Greek strong man was a real legend of the Australian showground circuit

"If there are mistakes, you pay for them. If there are not mistakes, you still pay for them," says Samson. "I did this interview to make the name of Samson last a little longer and that it is not completely forgotten. Many have seen me four or five times and have taken their children to see me. All the older Greeks on the Sunshine Coast still remember me," says the indomitable (Leon) Samson. – Neos Kosmos, 20 June, 2015.


I wrote the 2015 article which concluded with the above words. Leonithas Postoglithis changed his name to Leon Samson once he settled in Australia and adopted the life of the travelling showman.

He arrived in Australia in 1953. Within a few short years he became widely known by his stage name, Samson the Strongman from Greece. He toured the showgrounds and carnivals of Australia where he found fame not only for his feats of strength but an insane ability to consume inanimate objects such as metal, rubber, glass, you name it.

In the post-war years, before television really took hold in Australia, he was a star.

He came to mind again recently when his relatives in Greece sought to contact him after coming across the Neos Kosmos article of 2015. Since then I lost contact with him but I never really forgot him because his was a most colourful life, quite unlike any other that I have come across before.

So when his relatives in Greece sought news of him recently, I went back to my old notes and contacted the Greek Community of St George for news of him. The organisation had helped his daughter to find a place for him in Maroochydore, on the Sunshine Coast, Queensland. He spent his mornings there fishing and the evenings listening to a Greek radio station and would regularly call in to express his views on the world.

The organisation had kept an eye on him and it had been one of its social workers who had called on Neos Kosmos to write his story in 2015. So it was sad for me to learn and pass on the news to his relatives that he had died in 2017.

READ MORE: Sunshine Coast’s own Samson

For him the trek to Australia in 1953 was made not out of economic necessity but as an adventure. It led him to a fantastical life in the showbiz world of 1950s-60s Australia. His stage name was conferred on him by another showman, Chief Little Wolf, a Navajo from the US who ran his own travelling show and was famous for his strength and wrestling ability.
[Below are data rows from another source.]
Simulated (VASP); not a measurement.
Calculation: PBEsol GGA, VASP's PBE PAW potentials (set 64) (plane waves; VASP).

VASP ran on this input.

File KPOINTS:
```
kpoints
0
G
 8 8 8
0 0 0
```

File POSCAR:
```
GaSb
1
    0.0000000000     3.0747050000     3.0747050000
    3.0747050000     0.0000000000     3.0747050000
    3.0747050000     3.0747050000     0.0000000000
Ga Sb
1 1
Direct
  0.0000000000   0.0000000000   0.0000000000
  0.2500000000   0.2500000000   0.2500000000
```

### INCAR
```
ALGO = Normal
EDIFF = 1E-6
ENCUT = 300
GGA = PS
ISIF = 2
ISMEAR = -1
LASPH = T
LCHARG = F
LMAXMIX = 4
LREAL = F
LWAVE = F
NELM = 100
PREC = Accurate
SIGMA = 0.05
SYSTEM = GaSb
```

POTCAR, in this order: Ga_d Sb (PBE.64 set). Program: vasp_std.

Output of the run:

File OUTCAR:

“Chief Little Wolf asked me what job did I want and I said ‘strongman’, so he said ‘from now on you are Young Samson from Greece’. At that time, the movie Samson and Delilah, with Victor Mature, was very popular and that is how the name stuck,” Samson told Neos Kosmos in 2015. He had been a strong man in Greece before he came to Australia, learning the trade from a relative in Thrama who could bend iron with his hands and teeth.

Samson did not just make a living from his feats of strength. His ability to consume inanimate objects is what really cemented his name in Australian showbiz mythology.

The metal eating started in 1958 when singer Slim Dusty, the star of a show run by impresario Frank Foster, could not perform because of laryngitis. Samson who had the strong man act told Foster that he had a new act to keep the punters happy. He would swallow razor blades live. Thanks to this act he became the “most talked about strong man in the world”.

And to everyone’s amazement, including Foster’s, that is what he did and would keep on doing for the next 30 years. Keeping in mind that he lived into his 80s this aspect of his performance did him no harm.

Leon Samson lies on a bed of nails while a member of the audience brings down a sledge hammer on the granite boulder resting on his chest and stomach. Photo: Supplied

Foster said in a 1998 interview that Samson’s metal-eating act was the real thing accomplished with “the best set of teeth you can imagine” and not some circus illusion. X-rays verified that what the audiences saw passing through his mouth did indeed end up in his stomach.

In the late 1960s Greek businessman John Katopothis famously bet him $30,000 that he could not eat a full car in four years. Katopothis welched on the bet but the publicity that it generated was priceless.

An ABC documentary shows Samson calmly going about the business of stripping part of the car body and cutting up the metal into smaller pieces before consuming them. He tells the presenter that he had eaten about 680g the car as well as 54 razor blades for shows on the previous day.

What is interesting about the interview is not only watching Samson consuming bits of car but his calm description in an almost perfect Aussie accent of what it takes to carry out the feat.

“Sometimes there is a bit of discomfort if there are too many shows in a day. It takes about 20 hours to get the metal of out of the system,” he tells the presenter.

The Central Western Daily (24 April, 1969) announces that Samson “will give a $5,000 reward to any person who can duplicate his show act: it involves having a car run over you and a granite boulder broken on your chest with a sledge hammer as well as eating razor blades and breaking four-inch nails with your teeth.”

A crowd mills around before the show. The posters above them loudly declare the feats of the ‘Strong Man from Greece’. Photo: Supplied

He was to take his act to New Zealand and then back to Europe in 1971. Over the years he was to run his own businesses that were not related to entertainment. He eventually retired in 1994 to run the family farm in Veroia in northern Greece. But, ever the restless spirit, he returned to Australia to be close to his family in his declining years.

A photograph taken in 2015 shows him standing before a wall of newspaper cuttings describing the feats of his youth. He has lost one eye but the other eye is keen. And the broad face and strong neck show that there is still strength there.

It is late in offering a tribute and this is mine to Leon Samson and a life lived to the full.